Thousands of graduation speeches have been held or will be held during ceremonies at the nation’s 7000 colleges and universities this spring. Some have been inspiring, while most are repetitions of trite sentiments and a few simply sleep-inducing.
Among those thousands, three stand out (though I am sure there are dozens of others that were equally memorable): the first, the President’s at West Point. With his foreign policy approval ratings at 41%, Mr. Obama needed to change perceptions, and define a legacy that has been mired in scandal and ineffectiveness. The second was Michael Bloomberg’s address at Harvard, which addressed a growing problem of the illiberal left – tolerance of intolerance. The third was the speech delivered by Admiral William McRaven in Austin at the University of Texas, an inspiring talk based on his own experiences at basic SEAL training.
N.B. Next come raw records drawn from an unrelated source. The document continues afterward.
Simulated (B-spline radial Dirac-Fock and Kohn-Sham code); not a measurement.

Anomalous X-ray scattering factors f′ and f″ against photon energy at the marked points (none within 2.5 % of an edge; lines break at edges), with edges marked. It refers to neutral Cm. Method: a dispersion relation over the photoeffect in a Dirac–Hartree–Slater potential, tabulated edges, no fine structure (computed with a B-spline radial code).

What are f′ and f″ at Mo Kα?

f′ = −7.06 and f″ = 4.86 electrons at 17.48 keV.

Mr. Obama’s address at West Point “was,” according to The New York Times, “largely uninspiring” and “lacked strategic sweep.” The response from the cadets was muted. What the President did was to set up straw men and then knock them down. The problem is that no one, Republican or Democrat, had advocated the policies he suggested they had. Reading the speech, it seemed that the spectre of George Bush hovered over the podium. (Democracies are our closest friends and are far less likely to go to war.”) Again, sounding like Mr. Bush, he said: “I believe that a world of greater freedom and tolerance is not only a moral imperative; it also helps keep us safe.” But, less anyone mistake him for his predecessor, he set up straw men, adding that while we have an interest in pursuing peace and freedom beyond our borders, “not…every problem has a military solution.” He said we must restrain from “our willingness to rush into military adventures” and later added, for the benefit of Mr. Obama’s phantasmal straw men, that “a strategy that involves invading every country that harbors terrorist networks is naïve and unsustainable.” Of course, no one, not even the despised Mr. Bush, recommended such strategies.
The speech was defensive; it explained why standing on the sidelines would characterize his Administration: crises that “stir our conscience” or “push the world in a more dangerous direction but do not directly (my emphasis) threaten us, then the threshold for military action must be higher.” “..We should not go it alone.” Mr. Obama did assert that the most direct threat to America, at home and abroad, remains terrorism. Yet his only policy initiative was to call on Congress to support a new counterterrorism partnership fund “of up to $5 billion.” That represents .08% of current year’s defense budget. With it, the President expects to “train, build capacity and facilitate partner countries on the front lines,” countries that harbor those who pose America’s greatest threat – yet it will be done with less than one percent of the defense budget!